Before leaving for this trip I took the time to read the book “un anno sull’ Altipiano” (one year on the plateau) written by Emilio Lussu. This book is a literature masterpiece. Lussu was an officer of the Sassari Brigade (a Brigade coming from the Sardinia Island) and he fought one entire year along the Plateau of Asiago. With a dry writing style and without any judgement, the writer tells stories that nowadays are really difficult to believe in and to imagine but that unfortunately our grand-grandfathers lived probably without the possibility to narrate what occurred to them. After reading this book all the places you could visit there will have a different and deeper meaning to you, transforming a visit at a natural place in a real jump into history being able to recognize the places written in the book across its words.

Once you’ve left your off road vehicle at piazzale Lozze (Lozze Square) after kilometres of dirt road you can start walking up to the top of the Ortigara Mountain. While you are hiking you start feeling the hostility of the place. The woods disappear whilst the trenches start to be all around you accompanied by crosses, holes in the rocks where the sub-machine guns were throwing their load of death. Just to tell you about two numbers: the Ortigara Mountain has an height of 2105 meters and the top is eight meters lower than before the beginning of the war due to violent bombing. On this mountain more than ten thousand people passed away and nowadays evidences of those days are visible on the rusted barbed-wire fences and old food cans. If you observe the grey crushed stones beneath your feet you’ll not make a big effort to understand that everywhere is mixed with grenade splinters and Shrapnel. The nearer you are to the top the more the landscape becomes gloomy. Rocks. Crushed stones. Trenches.

Once reached the top and passed, depending on the chosen path, some tunnels, there are two cippuses. The Italian one and the Austrian one: both are there to remember the old battle front. The Italian one is called “Colonna Mozza” (Cut Column) and it symbolizes the broken lives and it has written “per non dimenticare” (not to forget). Each year the Alpini (the Italian mountain troops) are there at the mountain’s top to celebrate the memory together with the Austrian and Slovenian soldiers in a sign of brotherly remembrance.

Once passed the top of the mountain on your path you’ll meet the bell of the fallen. It is custom for the wayfarers to make the bell ring when they pass. So it will occur to you to listen the sad and lonely echo of that bell while you’re walking gray and dry landscape.

The landscape at the top and around it requires attention, it is composed by kilometres of terrain that can trick you because it really looks like the same with only small differences in height. It is also dangerous because there isn’t any source of water.

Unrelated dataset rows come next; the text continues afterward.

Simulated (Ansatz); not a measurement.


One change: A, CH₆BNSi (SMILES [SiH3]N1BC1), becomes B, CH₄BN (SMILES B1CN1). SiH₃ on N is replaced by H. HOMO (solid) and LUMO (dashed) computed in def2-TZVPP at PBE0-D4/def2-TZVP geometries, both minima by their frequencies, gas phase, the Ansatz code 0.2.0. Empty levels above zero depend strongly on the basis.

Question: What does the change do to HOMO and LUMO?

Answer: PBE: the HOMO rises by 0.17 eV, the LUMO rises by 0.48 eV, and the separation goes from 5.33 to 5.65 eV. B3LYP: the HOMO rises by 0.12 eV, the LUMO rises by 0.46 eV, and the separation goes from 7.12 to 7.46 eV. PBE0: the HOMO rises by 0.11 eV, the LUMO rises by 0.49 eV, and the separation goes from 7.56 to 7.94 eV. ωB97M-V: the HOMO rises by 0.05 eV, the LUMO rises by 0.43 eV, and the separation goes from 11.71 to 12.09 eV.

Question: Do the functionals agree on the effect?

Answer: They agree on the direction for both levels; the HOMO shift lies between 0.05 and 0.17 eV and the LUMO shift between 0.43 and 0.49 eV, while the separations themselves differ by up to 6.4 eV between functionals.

The evidences of war along your path are just countless. Trenches are omnipresent. Pieces of shoes, pieces of uniforms, glasses and than between the rusty barbed wires and the bomb splinters resurface, silently and white, the human bones. I’ve been mute at the thought of to whom belonged that remains and at the pains of the war.

In the area were deployed around 300’000 Italian soldiers and 150’000 Austrian soldiers and the dead where tens of thousands. There is nothing else to do than to listen to the silent whistling of the wind that incessantly blows on the Ortigara Mountain.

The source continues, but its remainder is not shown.